Couple teaches in China and spends summers on Lake Koronis

This article submitted by Linda Stelling on 8/16/00 and corrected on 9/27/00.

China teachers Ron-Michael and Daisy Pellant (shown at right with their children, Ruby, 2 1/2, and Max, eight and a half months) agree that teaching overseas is great. They start their fifth year of teaching in China this week at the International School of Beijing. They left their summer home on Lake Koronis Sunday to prepare for the new school year, which runs from mid-August to mid-June.

 Both are teachers at the middle school level, where Daisy is a health and theater teacher and Ron-Michael teaches computers. In the past, he has taught English and social science.

 The couple met in graduate school at the University of St. Thomas. Two years later they were teaching in Kuwait. Of their years as teachers, they have spent seven years overseas.

They learned about teaching overseas at a job fair. Their first foreign assignment was in Kuwait, where Robb and Linda Hoiseth of Paynesville were assigned to be their mentors. It was through the Hoiseths that they were introduced to Paynesville. They met the Hoiseths for the first time in Paynesville before traveling to Kuwait.

 The Pellants find it natural that they would want to teach overseas. They both have European mothers. Daisy's mother is a native of England, and Ron-Michael's is from Sweden. "I traveled a lot as a child," Daisy said. "I really valued that time." During college, Daisy lived in New Zealand and Australia for awhile.

 To teach overseas, they agree that a person needs to enjoy a challenge. "You are living in a foreign country where you do not know the language or culture, and you can't even read the signs to know where to go to the bathroom," Daisy said.

 "You need to be comfortable living clueless and get used to using hand signals to find your way around," she added.

 "We love the challenge," Ron-Michael said.

International school
"In China, they allow you to teach the way it should be, in smaller classes surrounded by a supportive community," Daisy said. "I'll take small class sizes and a positive education experience over a fancy textbook," she added.

 The private school where they teach is a preschool to 12th grade facility. It has about 1,200 students from more than 50 different countries. Because of the diversity of students, the Pellants speak English when teaching.

 The school is for the children of expatriats...ambassadors, teachers, and businessmen. Daisy explained there are no nationalist Chinese attending the school because the government fears they will become tainted by the Western thinking of the teachers.

 "We have almost every race and skin color in the classroom. There is almost no prejudice. The kids are so accepting of each other. The people are very warm and humorous," Ron-Michael added

 Daisy said the kids are really accepting of newcomers. They don't shun them but welcome them to join their group of friends.
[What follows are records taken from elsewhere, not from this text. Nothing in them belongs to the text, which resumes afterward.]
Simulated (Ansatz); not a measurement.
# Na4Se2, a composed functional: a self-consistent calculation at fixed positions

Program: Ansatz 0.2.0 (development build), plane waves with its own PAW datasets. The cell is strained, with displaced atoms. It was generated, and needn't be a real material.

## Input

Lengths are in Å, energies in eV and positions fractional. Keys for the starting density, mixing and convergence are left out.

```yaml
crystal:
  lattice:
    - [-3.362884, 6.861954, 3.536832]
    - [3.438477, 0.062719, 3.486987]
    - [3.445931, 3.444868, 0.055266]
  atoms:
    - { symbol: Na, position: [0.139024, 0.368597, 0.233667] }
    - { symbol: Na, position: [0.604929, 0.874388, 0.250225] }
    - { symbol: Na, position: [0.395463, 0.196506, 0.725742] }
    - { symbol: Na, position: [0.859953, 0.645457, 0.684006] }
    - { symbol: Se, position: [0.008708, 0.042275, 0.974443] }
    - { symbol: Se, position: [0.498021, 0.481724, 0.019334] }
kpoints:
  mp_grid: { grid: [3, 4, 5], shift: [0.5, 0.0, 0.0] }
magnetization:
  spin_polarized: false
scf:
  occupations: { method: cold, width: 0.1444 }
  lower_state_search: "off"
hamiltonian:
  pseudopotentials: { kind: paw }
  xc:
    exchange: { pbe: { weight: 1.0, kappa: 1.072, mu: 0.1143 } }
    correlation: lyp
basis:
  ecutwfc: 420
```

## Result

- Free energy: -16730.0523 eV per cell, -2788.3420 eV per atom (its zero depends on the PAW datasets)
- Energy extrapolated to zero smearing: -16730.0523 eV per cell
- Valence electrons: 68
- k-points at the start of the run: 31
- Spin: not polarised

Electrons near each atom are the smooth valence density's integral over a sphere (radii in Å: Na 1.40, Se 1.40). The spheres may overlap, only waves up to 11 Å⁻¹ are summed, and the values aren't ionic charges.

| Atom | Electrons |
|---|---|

Ron-Michael explained the students who have difficulties work hard and enjoy school. The school, teachers, and parents work together to help students. The students expect school to be fun, challenging, and interesting. Our culture in America is more competitive, he added.

 Being a private school, the students are able to take trips during the school year. Last year Ron-Michael took his China studies class to Mongolia for a week. Every year the students take a week out of the school year to study nearby. The studies are tied to the school curriculum.

 "The students do pretty much the same routine as students here. It is just on a different continent," Ron-Michael said. "They have sports after school and compete against other international schools. However, for a tournament, they fly to Japan or Malaysia instead of going to a neighboring town."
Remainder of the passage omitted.